Published on NewsOK Modified: August 25, 2014 at 4:35 pm •  Published: August 25, 2014

TRAVERSE CITY, Mich. (AP) — Gov. Rick Snyder ordered a review Monday of state standards for disposing certain types of radioactive waste in landfills, responding to public anger over the disclosure that material generated in Pennsylvania but rejected for storage there would be shipped to Michigan.

The Department of Environmental Quality will convene a panel of experts to study Michigan rules for dealing with such waste that have been in place since 1996. The standards have drawn recent attention as a Wayne County landfill prepared to receive a shipment of Pennsylvania radioactive material produced through the controversial process of oil and gas production known as hydraulic fracturing, or fracking.
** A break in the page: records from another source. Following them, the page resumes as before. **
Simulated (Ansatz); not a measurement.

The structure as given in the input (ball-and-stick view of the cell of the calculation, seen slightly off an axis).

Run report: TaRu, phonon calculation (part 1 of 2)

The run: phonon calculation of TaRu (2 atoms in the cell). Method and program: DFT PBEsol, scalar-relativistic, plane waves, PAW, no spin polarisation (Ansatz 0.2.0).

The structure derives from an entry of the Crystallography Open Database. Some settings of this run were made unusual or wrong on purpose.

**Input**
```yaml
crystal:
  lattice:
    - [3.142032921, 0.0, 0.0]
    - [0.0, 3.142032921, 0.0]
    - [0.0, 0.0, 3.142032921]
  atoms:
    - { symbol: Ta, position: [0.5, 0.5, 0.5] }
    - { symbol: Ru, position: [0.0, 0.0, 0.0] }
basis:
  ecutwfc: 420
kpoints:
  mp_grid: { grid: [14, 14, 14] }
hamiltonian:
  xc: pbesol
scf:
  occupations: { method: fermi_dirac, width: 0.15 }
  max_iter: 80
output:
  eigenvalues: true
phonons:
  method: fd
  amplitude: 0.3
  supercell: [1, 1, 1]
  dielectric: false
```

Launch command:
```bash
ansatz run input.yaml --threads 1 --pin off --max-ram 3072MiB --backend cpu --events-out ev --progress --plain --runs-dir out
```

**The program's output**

"We believe the standard in Michigan remains protective of our people and our natural resources," Snyder said, "but this advisory group of diverse experts, similar to the assembly that developed our standards, can provide an important, science-based and current review to make sure that's still the case."

The panel will include experts in the fields of health, waste disposal, oil and gas production and other interests, he said.

The Republican governor's announcement didn't satisfy critics, including environmentalists and Democratic leaders, who called for a moratorium on shipments of such waste from elsewhere.

"The state's action in authorizing hazardous radioactive waste to be dumped here is utterly and completely incompatible with everything Pure Michigan should stand for," said Mark Schauer, Snyder's Democratic re-election opponent.

Mike Berkowitz, legislative director for the Sierra Club, said the study was "more about public relations than protecting Michigan's drinking water sources."

The Wayne Disposal landfill in suburban Detroit is one of 17 commercial hazardous waste disposal facilities nationwide and the only one in Michigan certified to dispose of "technologically enhanced normally occurring radioactive material," or TENORM. The term refers to rocks, soils and other substances with radiation levels that, because of human activities, are higher than levels occurring naturally in the environment.